How do we talk about ‘other’ geographies in/of Europe?

The aim of the event „How do we talk about ‘other’ geographies in/of Europe? Decolonial perspectives on Central & South-East Europe“ is to explore the potential of using decolonial frameworks to researching Central-East Europe (CEE) and South-East Europe (SEE), and to discuss analytical value in collectively conceptualising these relational geographies through the movement of people, spatial imaginaries, and forms of border-work.

The online event will take place on 23 September, 2020, 5:00 PM – 7:00 PM CEST.

The event brings together scholars who work on CEE and SEE to explore the following questions:

1. How can we conceptualise CEE and SEE in research?

2. (How) do postdependence, postcolonial, and decolonial approaches to the region help usdefine, re-orient, or build resistance in and across CEE/SEE geographies?
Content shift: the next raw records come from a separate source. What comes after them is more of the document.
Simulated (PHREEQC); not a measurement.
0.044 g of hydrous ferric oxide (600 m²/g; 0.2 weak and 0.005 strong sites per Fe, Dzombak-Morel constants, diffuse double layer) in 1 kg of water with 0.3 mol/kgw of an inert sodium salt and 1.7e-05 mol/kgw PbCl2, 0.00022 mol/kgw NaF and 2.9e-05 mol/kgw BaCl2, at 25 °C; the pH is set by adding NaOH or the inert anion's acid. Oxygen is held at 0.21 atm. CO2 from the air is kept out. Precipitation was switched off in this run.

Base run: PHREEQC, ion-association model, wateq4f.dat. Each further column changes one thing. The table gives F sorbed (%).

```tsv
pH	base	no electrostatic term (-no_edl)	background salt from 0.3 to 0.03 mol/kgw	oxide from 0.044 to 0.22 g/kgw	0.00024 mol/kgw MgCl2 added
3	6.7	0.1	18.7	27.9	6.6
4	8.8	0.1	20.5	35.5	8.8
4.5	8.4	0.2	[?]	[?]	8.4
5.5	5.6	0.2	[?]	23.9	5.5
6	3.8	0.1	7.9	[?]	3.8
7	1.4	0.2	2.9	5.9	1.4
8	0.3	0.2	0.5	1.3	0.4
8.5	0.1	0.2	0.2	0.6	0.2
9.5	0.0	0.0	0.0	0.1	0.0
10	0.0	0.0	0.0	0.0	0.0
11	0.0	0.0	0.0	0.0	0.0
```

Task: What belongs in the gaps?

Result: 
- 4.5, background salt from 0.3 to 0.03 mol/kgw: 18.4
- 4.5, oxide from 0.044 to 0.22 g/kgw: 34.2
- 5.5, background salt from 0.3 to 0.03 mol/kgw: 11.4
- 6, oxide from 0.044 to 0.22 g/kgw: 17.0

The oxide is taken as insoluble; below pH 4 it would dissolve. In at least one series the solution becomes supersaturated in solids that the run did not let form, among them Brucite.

3. How can we use postdependence, postcolonial, and decolonial approaches to respond to some of the challenges in the region (e.g. epistemic inequalities between East and West, anti-migrant and xenophobic politics, the right-wing co-optation of postcolonial terminology)? What are their potential and limitations?

Speakers: Hana Červinková, Piro Rexhepi, Claudia Snochowska-Gonzalez, Ivan Kalmar (co-author of EEGA’s first special issue Understanding and Explaining Islamophobia in Eastern Europe.)

More information on the event and the link to register you will find on this website.

Oher interesting academic events tackling these questions are coming up soon, e.g. a workshop on „The Return of the Colonial: Understanding the Role of Eastern Europe in Global Colonisation Debates and Decolonial Struggles“ organised by EEGA fellow Zoltán Ginelli, Romina Istratii and Márton Demeter. It will take place on 27 September.

The workshop’s aim is to understand better what particular historical accounts and existing representations in western scholarship Eastern European scholars might need to ‘reclaim’ and how this could be pursued collectively. The workshop will result in a short commentary that will outline the state of Eastern European debates and opinions around these questions and will identify specific suggestions towards a more organised approach in engaging with and contributing to the relevant debates worldwide.